Lyft (LYFT) Q3 2025 earnings review
User Growth Accelerates and Cash Flow Hits $1B Milestone; Q4 Guidance Points to Strong Finish
Lyft delivered a strong Q3, with a notable acceleration in user growth. Active Riders surged 18% YoY, a significant step-up from 10% in Q2, driving record Gross Bookings of $4.8 billion (+16% YoY). The company achieved GAAP profitability for the third consecutive quarter and surpassed a major milestone, generating over $1 billion in free cash flow on a trailing twelve-month basis for the first time. The 'comeback strategy' appears to be gaining momentum, with guidance for Q4 pointing to further acceleration in top-line growth (Gross Bookings up 17-20% YoY), suggesting a strong end to the year.
๐ Bull Case
The 18% YoY growth in Active Riders is a key leading indicator that Lyft's product and marketing initiatives are resonating, expanding the top of the funnel at a much faster rate than in previous quarters.
Crossing the $1 billion TTM free cash flow mark provides significant financial flexibility for strategic investments in AVs (Waymo depot), acquisitions (TBR Global), and potential capital returns to shareholders.
The Q4 outlook for 17-20% Gross Bookings growth implies a clear acceleration from Q3, validating management's narrative that multiple growth catalysts are converging to build momentum into 2026.
๐ป Bear Case
Revenue growth of 11% continues to lag Gross Bookings growth of 16%, indicating a lower take rate (35.3% vs 37.1% YoY). This suggests that a portion of the growth may be coming from lower-margin sources or increased incentives.
The AV strategy, exemplified by the Waymo partnership in Nashville, requires upfront capital investment ($10-15M for a depot) with a payoff horizon that is likely many years away and subject to significant regulatory risk.
The recent acquisition of TBR Global Chauffeuring and reliance on FREENOW for European growth introduces significant integration and execution risk as the company expands into new, complex international markets.
โ๏ธ Verdict: ๐ข
Bullish. The acceleration in Active Riders, the company's core user metric, is the most compelling signal from the quarter. This top-line momentum, combined with sustained profitability and powerful free cash flow generation, outweighs concerns about take rate compression for now. The strong Q4 guidance suggests the 'comeback story' is gaining credibility.
Key Themes
Active Rider Growth Hits Escape Velocity
The standout metric of the quarter was the acceleration in Active Rider growth to 18% YoY, reaching a record 28.7 million. This is a significant breakout from the stable 10-11% growth seen in the prior three quarters and suggests that Lyft's focus on service levels, partnerships, and product innovation is successfully attracting and retaining more users to the platform, providing a strong foundation for future bookings growth.

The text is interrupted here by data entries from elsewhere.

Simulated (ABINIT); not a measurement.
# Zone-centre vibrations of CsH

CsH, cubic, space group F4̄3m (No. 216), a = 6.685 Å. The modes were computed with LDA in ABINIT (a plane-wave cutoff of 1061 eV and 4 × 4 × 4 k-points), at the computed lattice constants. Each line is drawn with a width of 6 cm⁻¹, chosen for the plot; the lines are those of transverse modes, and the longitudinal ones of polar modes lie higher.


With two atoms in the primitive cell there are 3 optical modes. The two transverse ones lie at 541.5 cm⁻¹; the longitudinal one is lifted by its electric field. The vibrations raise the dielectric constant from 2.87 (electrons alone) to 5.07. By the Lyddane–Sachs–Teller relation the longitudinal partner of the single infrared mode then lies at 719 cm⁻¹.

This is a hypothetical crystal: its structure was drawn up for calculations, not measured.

Financial Fortress: Free Cash Flow Surpasses $1 Billion
For the first time, Lyft's trailing twelve-month free cash flow exceeded $1 billion. This robust cash generation transforms the company's financial profile, enabling it to fund strategic growth initiatives like the TBR acquisition and Waymo partnership from operations, while also considering shareholder returns. This level of cash flow demonstrates the high operating leverage of the business model at scale.
Take Rate Compression Contradicts Profit Narrative
A key concern is the divergence between top-line growth metrics. While Gross Bookings grew a strong 16% YoY, Revenue only grew 11%. This caused the effective take rate (Revenue as a % of Gross Bookings) to fall to 35.3% from 37.1% in Q3 2024. This trend suggests that a portion of the growth is being fueled by incentives or a mix shift to lower-margin products, putting pressure on the translation of bookings to high-quality revenue.
Partnerships and Acquisitions Presented as 'Converging Catalysts'
Management is framing 2026 as an inflection point driven by the convergence of multiple growth vectors. This includes the recently launched United Airlines partnership, the full-year impact of the FREENOW acquisition in Europe, and the integration of the newly acquired TBR Global Chauffeuring business. These initiatives significantly expand Lyft's Total Addressable Market and diversify its revenue streams beyond core on-demand rideshare.
AV Strategy Becomes More Concrete with Waymo Partnership
Lyft's autonomous vehicle strategy is moving from theoretical to practical with the Waymo partnership in Nashville. The company will invest $10-15M in a depot to manage a fleet of AVs. The 'integrated supply management' model aims to maximize utilization across both Lyft's and Waymo's platforms, with Lyft earning revenue regardless of which app originates the ride. This represents a tangible, albeit long-term, step towards monetizing the AV ecosystem.
California Insurance Reform: A 2026 Growth Story with Uncertainty
Management is highly optimistic about California's SB 371 insurance reform, which takes effect in 2026. They plan to pass the 'vast majority' of savings to riders to stimulate demand. While this is a potential tailwind, it remains a future catalyst with uncertain impact on incremental profitability and highlights the business's sensitivity to regulatory shifts.
Other KPIs
Stable. Lyft's profitability remains strong and consistent. Q3 Adjusted EBITDA of $138.9M represented a 2.9% margin on Gross Bookings, a step up from 2.6% a year ago and stable with Q2's 2.9% margin. The company has now delivered three consecutive quarters of GAAP Net Income, solidifying its path to sustained profitability.
Stable. The company delivered its tenth consecutive quarter of double-digit year-over-year rides growth. The 15% growth rate is consistent with recent quarters, providing a steady drumbeat of volume growth that underlies the expansion in Gross Bookings and Active Riders.
Guidance
Accelerating. The midpoint of the guidance ($5.07B) implies 18.5% YoY growth. This represents a clear acceleration from the 16% growth reported in Q3 and 12% in Q2, signaling management's confidence in finishing the year with strong momentum.
Stable to Accelerating. This guidance (implying 15-19% growth) is an improvement from Q3's 15% growth at the high end of the range. This continues the trend of strong volume expansion on the platform.
Stable. The guidance implies an Adjusted EBITDA margin of approximately 2.7% to 3.0% (midpoint 2.86%). This is consistent with the 2.9% margin achieved in Q2 and Q3, indicating a continued focus on maintaining profitability levels while accelerating top-line growth.